Spying on innocent British citizens by US intelligence was allowed by Tony Blair’s government - and still goes on

Leaked documents reveal a practice called 'contact chaining' was used to monitor British citizens with only a tangential link with a terrorist suspect

Oliver Wright
Wednesday 20 November 2013 21:25 GMT
Tony Blair with President Bush in 2002
Tony Blair with President Bush in 2002

Tony Blair’s government gave America permission to store and analyse the email, mobile phone and internet records of potentially millions of innocent Britons. At the same time US security officials drew up plans to spy on British citizens unilaterally, without the knowledge of the UK government.

The revelations have emerged in leaked documents obtained by the National Security Agency (NSA) whistleblower Edward Snowden.

The documents reveal that in 2004 the UK allowed the US to store and target any UK landline numbers of people linked to a suspected person. In 2007 this was expanded to include mobiles, faxes, email and IP addresses. The deal meant that British citizens could be spied on even if they only had a tangential link with a terrorist suspect. US intelligence uses a practice called “contact chaining” – gathering data not just on surveillance target, but that of their friends and their friends, too. There is no evidence that the practice has been discontinued.

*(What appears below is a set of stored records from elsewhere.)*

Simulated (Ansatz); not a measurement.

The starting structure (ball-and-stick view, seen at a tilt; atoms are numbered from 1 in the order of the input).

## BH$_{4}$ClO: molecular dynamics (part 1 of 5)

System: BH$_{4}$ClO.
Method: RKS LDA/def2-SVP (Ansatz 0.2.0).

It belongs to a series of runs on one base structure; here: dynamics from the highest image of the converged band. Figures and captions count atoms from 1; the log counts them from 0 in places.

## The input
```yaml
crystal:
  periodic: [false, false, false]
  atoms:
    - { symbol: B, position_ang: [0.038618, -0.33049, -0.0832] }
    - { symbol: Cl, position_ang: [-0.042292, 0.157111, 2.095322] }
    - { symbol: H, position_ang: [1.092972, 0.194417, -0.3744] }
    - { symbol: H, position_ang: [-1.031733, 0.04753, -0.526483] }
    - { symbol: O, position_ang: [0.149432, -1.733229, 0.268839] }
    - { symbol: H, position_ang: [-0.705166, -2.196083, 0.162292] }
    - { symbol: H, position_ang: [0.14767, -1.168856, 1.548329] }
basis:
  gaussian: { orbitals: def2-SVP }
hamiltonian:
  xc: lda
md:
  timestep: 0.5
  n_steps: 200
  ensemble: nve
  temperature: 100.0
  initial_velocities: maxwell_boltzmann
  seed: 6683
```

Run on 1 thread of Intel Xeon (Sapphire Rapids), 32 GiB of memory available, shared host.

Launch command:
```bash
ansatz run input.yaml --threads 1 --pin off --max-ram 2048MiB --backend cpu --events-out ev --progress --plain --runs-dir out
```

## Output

The documents, which have been seen by Channel 4 News and The Guardian, confirm for the first time that the American intelligence is able to spy on UK citizens who are not terror suspects. One, a January 2005 draft memo, was split into two different versions: one for sharing with US “five eyes” allies, including Britain, and one for US intelligence eyes only.

The version shared with Britain said the US could spy on British citizens “with the full knowledge and cooperation” of our government, and when it was “in the interests of both nations”.

But the version given to US intelligence staff said it “may be advisable and allowable to target… unilaterally when it is in the best interests of the US and necessary for US national security”. The memo makes clear the results would remain “NOFORN” – not for release even to British intelligence.

Another memo from 2007 sets out in more detail what kind of surveillance the NSA could and could not do.

It shows the NSA was still barred from making any UK citizen a target of surveillance that would look at the content of their communications without getting a warrant.

However, they were “authorised to unmask UK contact identifiers resulting from incidental collection”, “utilise the UK contact identifiers in Sigint development contact chaining analysis” and “retain unminimised UK contact identifiers incidentally collected under this authority within content and metadata stores”.

The document does not say whether the UK Liaison Office, which is operated by GCHQ, discussed this rule change with ministers in London before granting approval, nor who within the intelligence agencies would have been responsible for the decision.

A spokeswoman for the NSA declined to answer questions on whether the draft directive had been implemented and, if so, when. GCHQ also refused to comment.

The British Foreign Secretary in 2005 was Jack Straw, and in 2007 it was Margaret Beckett. When Channel 4 and The Guardian approached both to ask if they knew about or sanctioned a change in policy, they declined to comment.

France, Germany and Spain have all recently summoned their respective US ambassadors to discuss surveillance within their borders, while this month the UK ambassador to Germany was invited to discuss alleged eavesdropping from the UK embassy in Berlin.